Nur Faisal from the University of Waterloo, one of the researchers involved in the study, told phys.org that it might be possible for the minimum time scale in the universe to actually be much larger than Planck time. He also said that this can be “directly tested experimentally.”
No experiment has ever come close to examining Planck time directly because it is so short. Nevertheless, as phys.org points out, there is a good amount of theoretical support for the existence of Planck time. Faisal explains: “In our paper, we have proposed that time is discrete in nature, and we have also suggested ways to experimentally test this proposal.”
So, how do they figure that time might be much larger than Planck time? They measured the rate of spontaneous emission of a hydrogen atom:
The modified quantum mechanical equation predicts a slightly different rate of spontaneous emission than that predicted by the unmodified equation, within a range of uncertainty. The proposed effects may also be observable in the decay rates of particles and of unstable nuclei.
The researchers also mention that their findings could change the basic equations of quantum mechanics, and would modify the very definition of time that’s understood today.
The Illusion of Reality
According to the rules of quantum mechanics, our observations, and as some scientists like to call them, ‘factors associated with consciousness,’ influence the universe at the most fundamental levels. When physicists look at reality at the smallest scales, it becomes clear that an atom’s behaviour is dependant on the physicist’s observations.
“I regard consciousness as fundamental. I regard matter as derivative from consciousness. We cannot get behind consciousness. Everything that we talk about, everything that we regard as existing, postulates consciousness.” – Max Planck
As per this experiment, researchers noted that our perception of time as something that is continuously flowing is just an illusion. Faizal explains:
The physical universe is really like a movie/motion picture, in which a series of still images shown on a screen creates the illusion of moving images. Thus, if this view is taken seriously, then our conscious precipitation of physical reality based on continuous motion becomes an illusion produced by a discrete underlying mathematical structure. This proposal makes reality platonic in nature. However, unlike other theories of platonic idealism, our proposal can be experimentally tested and not just be argued for philosophically.
Faizal is referring to Plato’s idea that true reality exists independent of our senses. Perhaps the true makeup of what we perceive to be reality is beyond our ability to perceive?
More confusing research about ‘time’ below:
The Delayed Choice/Quantum Eraser Experiment
The delayed choice experiment illustrates how what happens in the present can change what happens(ed) in the past. It also shows how time can go backwards, how cause and effect can be reverted, and how the future caused the past.
To understand the delayed choice experiment, you have to understand the quantum double slit experiment, which is used to show how factors associated with consciousness create different behaviours in an atom, as mentioned earlier.
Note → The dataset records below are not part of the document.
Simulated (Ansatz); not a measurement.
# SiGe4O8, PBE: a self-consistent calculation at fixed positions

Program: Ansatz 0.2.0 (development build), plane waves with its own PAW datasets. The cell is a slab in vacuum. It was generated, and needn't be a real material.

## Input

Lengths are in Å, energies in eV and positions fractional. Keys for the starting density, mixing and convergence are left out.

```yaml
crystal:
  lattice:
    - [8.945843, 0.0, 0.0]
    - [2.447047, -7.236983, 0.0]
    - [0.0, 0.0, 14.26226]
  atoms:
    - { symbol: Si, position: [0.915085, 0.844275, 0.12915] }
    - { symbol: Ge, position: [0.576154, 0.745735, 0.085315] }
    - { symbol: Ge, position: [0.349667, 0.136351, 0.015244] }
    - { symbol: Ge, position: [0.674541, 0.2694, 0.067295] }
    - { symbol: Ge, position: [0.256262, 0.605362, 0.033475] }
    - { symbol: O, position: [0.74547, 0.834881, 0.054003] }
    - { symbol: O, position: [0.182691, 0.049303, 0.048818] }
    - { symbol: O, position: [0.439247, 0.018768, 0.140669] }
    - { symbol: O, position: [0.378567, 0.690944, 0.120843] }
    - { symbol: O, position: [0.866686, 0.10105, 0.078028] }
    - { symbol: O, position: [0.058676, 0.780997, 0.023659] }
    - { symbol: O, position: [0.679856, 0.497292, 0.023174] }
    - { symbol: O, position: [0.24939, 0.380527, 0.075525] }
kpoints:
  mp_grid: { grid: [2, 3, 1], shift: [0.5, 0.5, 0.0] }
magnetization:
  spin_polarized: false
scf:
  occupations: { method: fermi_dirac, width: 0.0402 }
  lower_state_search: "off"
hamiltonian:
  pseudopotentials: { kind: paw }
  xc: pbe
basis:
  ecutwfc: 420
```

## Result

In this experiment, tiny bits of matter (photons, electrons, or any atomic-sized object) are shot towards a screen that has two slits in it. On the other side of the screen, a high tech video camera records where each photon lands. When scientists close one slit, the camera will show us an expected pattern, as seen in the video below. But when both slits are opened, an “interference pattern” emerges – they begin to act like waves. This doesn’t mean that atomic objects are observed as a wave (even though it recently has been observed as a wave), but rather that each photon individually goes through both slits at the same time and interferes with itself, but it also goes through one slit, and it goes through the other. Furthermore, it goes through neither of them. The single piece of matter becomes a “wave” of potentials, expressing itself in the form of multiple possibilities, and this is why we get the interference pattern.
How can a single piece of matter exist and express itself in multiple states, without any physical properties, until it is “measured” or “observed”? Furthermore, how does it choose which path, out of multiple possibilities, it will take?
Then, when an “observer” decides to measure and look at which slit the piece of matter goes through, the “wave” of potential paths collapses into one single path. The particle goes from becoming, again, a “wave” of potentials into one particle taking a single route. It’s as if the particle knows it’s being watched. The observer has some sort of effect on the behaviour of the particle.
Multiple experiments have found that factors associated with consciousness “significantly” correlated in predicted ways with perturbations in the double slit interference pattern.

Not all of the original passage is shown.